In the case of an animation layer (GIF or MNG), the name of the layer can be used to specify certain parameters : Layer_name (delay in ms) (combination mode), for example Frame-1 (100 ms) (replace). The delay sets the time during which the layer is visible in the animation. The combination mode sets whether you combine the layer with the previous layer or replace it: the two modes are (combine) or (replace).

Layers characteristics

Above the layer list, it is possible to specify some properties for the active layer. The active layer is the one highlighted in blue. The properties are : "Layer mode", "Lock Alpha channel", and "Opacity".

Layer modes

The layer mode determines how the layer interacts with the other layers. From the combo box you can access all the modes provided by GIMP. The layer modes are fully detailed in Section 2, “Layer Modes”.


If you check this option the transparent areas of the layer will be kept, even if you have checked the Fill transparent areas option for the Bucket fill tool.

Figure 14.3. Example for Locking Alpha Channel

Example for Locking Alpha Channel

The active layer has three horizontal, opaque, green stripes on a transparent background. We paint a vertical red stripe. Lock unchecked: Opaque and transparent areas of the active layer are painted with red.

Example for Locking Alpha Channel

Lock checked: Only opaque areas of the active layer are painted with red. Transparent areas are preserved.

[Tip] Tip

If a layer name in the Layer Dialog is in bold, then this layer has no Alpha channel.

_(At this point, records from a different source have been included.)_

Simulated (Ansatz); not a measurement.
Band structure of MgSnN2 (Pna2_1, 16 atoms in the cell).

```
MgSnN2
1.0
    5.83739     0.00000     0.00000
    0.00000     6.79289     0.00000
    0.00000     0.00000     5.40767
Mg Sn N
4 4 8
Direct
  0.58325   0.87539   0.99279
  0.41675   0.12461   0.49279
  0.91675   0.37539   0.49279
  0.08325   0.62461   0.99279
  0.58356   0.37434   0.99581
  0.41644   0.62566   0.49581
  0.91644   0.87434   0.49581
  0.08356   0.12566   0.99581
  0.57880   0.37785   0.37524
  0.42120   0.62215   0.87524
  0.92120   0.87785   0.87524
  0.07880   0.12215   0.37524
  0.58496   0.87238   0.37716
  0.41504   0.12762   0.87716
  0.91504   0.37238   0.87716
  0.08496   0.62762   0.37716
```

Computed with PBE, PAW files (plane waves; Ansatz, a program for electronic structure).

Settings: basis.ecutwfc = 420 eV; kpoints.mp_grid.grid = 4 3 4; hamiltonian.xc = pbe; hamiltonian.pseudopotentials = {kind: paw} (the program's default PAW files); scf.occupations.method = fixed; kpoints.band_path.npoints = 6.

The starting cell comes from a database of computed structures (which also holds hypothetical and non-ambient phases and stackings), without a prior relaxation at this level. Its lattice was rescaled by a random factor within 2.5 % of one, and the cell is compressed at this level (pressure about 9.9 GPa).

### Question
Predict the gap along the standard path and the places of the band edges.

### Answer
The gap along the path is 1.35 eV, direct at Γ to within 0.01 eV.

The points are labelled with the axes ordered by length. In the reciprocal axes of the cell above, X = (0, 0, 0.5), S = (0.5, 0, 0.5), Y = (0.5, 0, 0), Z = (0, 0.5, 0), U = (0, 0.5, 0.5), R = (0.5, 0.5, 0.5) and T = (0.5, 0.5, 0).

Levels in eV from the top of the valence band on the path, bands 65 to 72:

By moving the slider you give more or less opacity to the layer. With a 0 opacity value, the layer is transparent and completely invisible. Don't confuse this with a Layer Mask, which sets the transparency pixel by pixel.

Layer management

Under the layer list a set of buttons allows you to perform some basic operations on the layer list.

New layer

Here you can create a new layer. A dialog is opened where you can enter the Layer name, perhaps change the default Height and Width, and choose the Layer fill type that will be the new layer's background.

Raise layer

Here you can move the layer up a level in the list. Press the Shift key to move the layer to the top of the list.

Lower layer

Here you can move the layer down a level in the list. Press the Shift key to move the layer to the bottom of the list.

[Tip] Tip

To move a layer at the bottom of the list, it may first be necessary to add a transparency channel (also called Alpha channel) to the Background layer. To do this, right click on the Background layer and select Add Alpha channel from the menu.

Duplicate layer

Here you can create a copy of the active layer. Name of new layer is suffixed with a number.

Anchor layer

When the active layer is a temporary layer (also called floating selection) shown by this icon , this button anchors it to the previous active layer.

Delete layer

Here you can delete the active layer.

More layer functions

Other functions about layer size are available in the Layer Drop down menu you get by right clicking on the Layer Dialog. You can find them also in the Layer sub-menu of the image menu.

You will find merging layers functions in the Image menu.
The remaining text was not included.